The Minton tiles, which were part and parcel of iconic 19th-century buildings across the world, will now be restored in all their former glory
The ongoing restoration of the Chhatrapati Shivaji Maharaj Terminus (CSMT) has helped unearth some unlikely treasures. Over the weekend, railway engineers found two 1,000-sqft rooms full of undisturbed original patterned tile flooring, which was hidden under the cement tiles that had been laid over it.
One of the 1,000-sqft rooms where the tiles were found
The iconic building is known to have a mix of Minton encaustic tiles and blue basalt patterned floorings, which were a matter pride in the nineteenth century. The tile patterns were an important feature of all iconic public buildings not only in England but also across the world, including the United States Capitol.

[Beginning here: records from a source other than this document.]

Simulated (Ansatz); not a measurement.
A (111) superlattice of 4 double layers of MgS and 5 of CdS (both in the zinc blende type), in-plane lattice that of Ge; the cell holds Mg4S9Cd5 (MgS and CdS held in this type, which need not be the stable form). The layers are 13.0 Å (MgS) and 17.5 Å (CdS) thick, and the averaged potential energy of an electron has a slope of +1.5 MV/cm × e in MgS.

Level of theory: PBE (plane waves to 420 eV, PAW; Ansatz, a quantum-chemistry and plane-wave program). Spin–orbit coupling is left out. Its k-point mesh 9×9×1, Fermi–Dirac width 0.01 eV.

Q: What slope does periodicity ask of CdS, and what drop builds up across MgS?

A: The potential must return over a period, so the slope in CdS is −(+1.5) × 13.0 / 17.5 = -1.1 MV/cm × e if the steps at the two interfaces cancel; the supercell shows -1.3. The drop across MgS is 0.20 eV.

Once they are restored, the flooring will look something like this
A railway engineer working on the project said, "CSMT, which is a UNESCO world heritage site building is being completely restored and as a part of that process, the old offices and artificial alterations done to the building are being dismantled. When we removed the layer of cement tile floorings, we uncovered the original tile work that is intact and now plan to restore it. We will get conservation architects to work on it."
"While the corridors have similar Minton tiles, the inside rooms also have similar patterns, which are in the process of being cleaned up now. One can see a mix of blue and red tiles and a few others that are white," he added.
One by one
"The floor in one of the rooms has black and white squares and the other has reddish-yellow and blue Minton patterned tiling, which is now covered under dust and rubble. It was once a key feature of this building. The two rooms of about 1,000 sq ft each were the cash office of CR with a maze of tables and chairs, cabins, and false ceiling," said an official.
"The corridors and rooms are being restored one by one and are being stripped of all the artificial touches. We are turning the building into its original form. Once restored, we can walk through the corridors and the breeze will flow as it used to without any hurdles," he added.
Central Railway's chief public relations officer Sunil Udasi confirmed that the railways intended to restore all types of original tile patterns found at the railway cash offices. He also said that the corridors would be free of all clutter.
Railway officials said that the flooring would now be washed to make the entire tiling pattern properly visible. "Once this is done, we shall call conservation experts so that they can examine and identify them and give their opinion. But in all cases, we intend to restore them to their original form," said the engineer.
"The first step should be to clean and restore them to their original glory. If it is not possible to restore them, an attempt should be made to get to the closest replica," said conservation architect Vikas Dilawari.
Designed by Fredrick William Stevens, the heritage building for the Great Indian Peninsula Railway's (now Central Railway) head office was constructed meticulously for 10 years between 1878 and 1888, with Indian contractors, workers and students from the JJ School of Art.